Seven years since it was founded, policymakers at home and around the world are getting serious about regulating Airbnb. But understanding the impact the company has on cities, let alone controlling it, won’t be easy.
Airbnb / Via airbnb.com
When decades-old restrictions that prevented Americans from visiting Cuba were lifted earlier this year, savvy travelers started making plans to visit the island before an influx of tourists changed the nature of the country forever. Once upon a time, observers might have watched to see how long it took the first Starbucks or McDonald's to open on the island. But news from Cuba suggests that, in 2015, the first American cultural export to reach Cuban shores might not have been the Frappuccino or the Big Mac — but the sharing economy, in the form of Airbnb.
Just two months since launching in Cuba, Airbnb has seen the number of Cuban hosts grow by 100%, from 1,000 accounts in April to a total of 2,000 listings as of late May. Rapid uptake in Cuba, where home-sharing is a tradition, isn't necessarily a surprise, but it is an indication that Airbnb isn't just a fad among yuppies, or a phenomenon particular to tech-forward metropolises like San Francisco and New York, but a growing part of global culture. Airbnb is now active in 186 countries and valued at $20 billion; according to founder Brian Chesky, the platform could soon see a million stays per night.

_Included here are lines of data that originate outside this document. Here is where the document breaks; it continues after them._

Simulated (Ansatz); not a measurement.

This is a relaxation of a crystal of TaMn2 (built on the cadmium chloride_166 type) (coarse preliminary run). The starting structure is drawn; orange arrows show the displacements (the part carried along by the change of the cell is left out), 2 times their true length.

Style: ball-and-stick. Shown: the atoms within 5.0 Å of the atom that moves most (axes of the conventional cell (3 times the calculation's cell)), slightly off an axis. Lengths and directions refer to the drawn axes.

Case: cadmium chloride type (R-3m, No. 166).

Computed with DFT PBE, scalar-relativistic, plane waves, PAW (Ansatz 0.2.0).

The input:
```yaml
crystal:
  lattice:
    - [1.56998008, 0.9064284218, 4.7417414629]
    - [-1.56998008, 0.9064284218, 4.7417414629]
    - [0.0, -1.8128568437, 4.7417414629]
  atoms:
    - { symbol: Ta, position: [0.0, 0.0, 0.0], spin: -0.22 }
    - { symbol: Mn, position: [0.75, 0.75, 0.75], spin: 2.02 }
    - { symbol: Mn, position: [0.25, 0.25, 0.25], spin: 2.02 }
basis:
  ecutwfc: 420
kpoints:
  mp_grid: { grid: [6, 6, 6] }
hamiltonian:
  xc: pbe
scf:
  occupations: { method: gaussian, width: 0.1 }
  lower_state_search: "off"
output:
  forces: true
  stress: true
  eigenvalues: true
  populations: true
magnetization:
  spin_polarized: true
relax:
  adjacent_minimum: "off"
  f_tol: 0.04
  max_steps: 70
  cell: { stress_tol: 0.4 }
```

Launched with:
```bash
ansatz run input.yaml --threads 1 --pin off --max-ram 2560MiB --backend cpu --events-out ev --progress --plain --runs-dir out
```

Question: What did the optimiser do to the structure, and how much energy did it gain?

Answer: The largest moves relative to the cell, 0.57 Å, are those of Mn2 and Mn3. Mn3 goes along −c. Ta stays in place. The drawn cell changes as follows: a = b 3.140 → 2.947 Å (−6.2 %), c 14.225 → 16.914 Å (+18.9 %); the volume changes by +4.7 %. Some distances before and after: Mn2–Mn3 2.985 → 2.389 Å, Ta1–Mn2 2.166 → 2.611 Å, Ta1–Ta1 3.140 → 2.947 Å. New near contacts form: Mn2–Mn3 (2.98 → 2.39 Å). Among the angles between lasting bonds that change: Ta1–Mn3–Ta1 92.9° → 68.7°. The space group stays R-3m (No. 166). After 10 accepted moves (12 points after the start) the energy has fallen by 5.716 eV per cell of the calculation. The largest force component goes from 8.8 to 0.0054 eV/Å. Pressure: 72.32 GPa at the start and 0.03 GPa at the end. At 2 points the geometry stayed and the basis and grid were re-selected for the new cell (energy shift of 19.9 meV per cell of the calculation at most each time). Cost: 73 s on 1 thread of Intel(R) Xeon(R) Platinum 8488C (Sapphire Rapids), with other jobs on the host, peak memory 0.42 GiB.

But meanwhile, at home, hostility toward the company is mounting — especially in San Francisco, the very city where Airbnb was founded, and the one cities around the world will undoubtedly look to for precedent when it comes time for them to regulate the fast-growing, global company. But in San Francisco and around the world, the challenges to regulating Airbnb, and the so-called sharing economy in general, are going to be a major difficulty for cash-strapped and technologically inept city governments to overcome.